President Barack Obama had previously pledged to withdraw all regular U.S. combat troops – currently 90,000 strong – from Afghanistan no later than the end of 2014. At least 20,000 Americans will quit the country by the end of 2012, the Pentagon says.

Some Special Forces are slated to remain behind as advisers, potentially for years. But they might number only a few thousand.

Without U.S. combat forces and, just as importantly, America’s logistical expertise, the roughly 40 other ISAF nations, together providing some 60,000 troops, can’t hope to continue fighting – nor is there any indication they want to. France and Germany, two of the biggest force-providers outside the U.S., are already beginning their pull-outs. 

The fighting in Afghanistan is largely seasonal. Violence escalates in the spring and summer and declines in the autumn and winter. Extreme cold, snow and poor visibility block the Taliban’s supply routes connecting their safe havens in Pakistan to the main battlefields in east, south and central Afghanistan. There are just two fighting seasons remaining before the scheduled end of the U.S. mission.

And that has forced NATO commanders and their Afghan allies to narrow their focus. With time running out, ISAF has had to invest its resources where the coalition believes they can make the most lasting difference – and fastest.

“You kill off an insurgency by choking off the things it needs,” explains U.S. Army Lt. Col. Curtis Taylor, commanding forces in western Paktika, including Marzak. “The hardest are fighting men and safe havens. The easiest are weapons and the support of the local populace.”

In other words, there’s no chance, particularly this late in the game, that the coalition can kill its way to victory. More young men – Pakistanis, mostly – join the Taliban and other extremist groups every year than the U.S and its allies can hope to kill. “I’m not sure there’s an end to the wave of people the Taliban can recruit on the Pakistani side of the border,” says Maj. Eric Butler, Taylor’s intelligence chief.

And since an invasion of Pakistan isn’t on the cards, ISAF can only hope to interdict weapons by blocking Taliban supply route, and also win the support of some everyday Afghans while pushing Afghan soldiers and police to take the lead on security operations. 

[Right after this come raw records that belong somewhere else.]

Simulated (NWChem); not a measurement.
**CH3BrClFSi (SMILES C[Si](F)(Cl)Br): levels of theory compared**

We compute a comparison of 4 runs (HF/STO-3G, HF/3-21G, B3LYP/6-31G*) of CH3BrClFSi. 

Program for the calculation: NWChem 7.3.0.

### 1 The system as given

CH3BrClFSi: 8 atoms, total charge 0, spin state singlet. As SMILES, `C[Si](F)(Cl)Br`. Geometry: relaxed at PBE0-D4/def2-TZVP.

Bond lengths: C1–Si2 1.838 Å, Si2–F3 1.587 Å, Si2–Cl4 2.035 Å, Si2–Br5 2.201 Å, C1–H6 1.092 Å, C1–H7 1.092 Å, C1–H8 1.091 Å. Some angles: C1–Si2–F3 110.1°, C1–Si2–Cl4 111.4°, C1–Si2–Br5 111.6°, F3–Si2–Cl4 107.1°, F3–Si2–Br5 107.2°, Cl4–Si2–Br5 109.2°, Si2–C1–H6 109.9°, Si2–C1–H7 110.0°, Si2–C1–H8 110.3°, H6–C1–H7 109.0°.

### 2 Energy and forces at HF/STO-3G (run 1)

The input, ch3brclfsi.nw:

Meanwhile, the Americans are offering Taliban one last chance to “reintegrate” with mainstream Afghan society by joining one of the pro-government militias. The goal with this initiative is to draw a clearer distinction between native-born Afghans who are sympathetic with Taliban ideology but not terribly motivated to destabilize the Afghan government, and foreign extremists who are determined to tear down Kabul.

“There’s a big difference between foreign fighters and the local Taliban,” say Capt. Jim Perkins, commanding troops in Marzak. “They [the local Taliban] are very much against the foreign fighters.”

U.S. commanders consider each security scheme and territorial gain in light of prospects for full Afghan control. If the Afghans can’t take it over, and soon, it’s probably not worth doing so late in the waning intervention. “How do we make this sustainable?” Taylor says he asks himself.

Protect Your Own

The Afghan Local Police (ALP) program, of which Mohamed is a member, overlaps with many of the commanders’ goals. The year-old initiative, launched in nearby Logar Province last year, aims to help far-flung communities protect themselves against Taliban attack by installing small, minimally-equipped, locally-recruited and -based police forces.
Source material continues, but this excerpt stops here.